Shafak had faced charges over comments made by her fictional characters on the massacre of Armenians under the Ottoman Empire during World War One.

Outside the Istanbul court house riot police with shields tried to contain scuffles between dozens of protesters.

Shafak is one of a number of writers, journalists and academics pursued by nationalist prosecutors under article 301 of Turkey's penal code for allegedly insulting 'Turkishness'.

The EU, which Turkey hopes to join, has repeatedly urged Ankara to abolish article 301, saying it violates the principle of freedom of expression and thought.

The government is split over whether to scrap the article, fearing a nationalist backlash ahead of elections next year.

The hearing got off to a bad start when the plaintiffs demanded the judge remove foreigners from the court room.
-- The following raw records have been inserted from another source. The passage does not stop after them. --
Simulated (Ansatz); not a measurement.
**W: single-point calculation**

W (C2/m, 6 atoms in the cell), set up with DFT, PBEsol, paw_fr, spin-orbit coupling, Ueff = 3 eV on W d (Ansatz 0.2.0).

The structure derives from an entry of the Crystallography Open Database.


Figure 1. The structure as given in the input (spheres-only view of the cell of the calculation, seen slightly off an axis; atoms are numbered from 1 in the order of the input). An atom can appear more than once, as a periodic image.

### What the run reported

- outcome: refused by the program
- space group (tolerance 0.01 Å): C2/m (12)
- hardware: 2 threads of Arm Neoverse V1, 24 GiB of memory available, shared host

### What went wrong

''The judge was under pressure and the verdict was already clear so we withdrew from the case because of that,'' said Ahmet Ulger, one of the plaintiff lawyers.

In Shafak's best-selling novel ''The Bastard of Istanbul'', fictional Armenian characters make disparaging remarks about Turks and refer to a genocide of Armenians by Ottoman Turks.

Turkey denies claims that 1.5 million Armenians were killed in a systematic genocide. It says Christian Armenians and Muslim Turks were killed in a partisan conflict at that time.

The Muslim country's most famous novelist Orhan Pamuk went on trial earlier this year also for insulting ''Turkishness''. His case was later dropped on a technicality.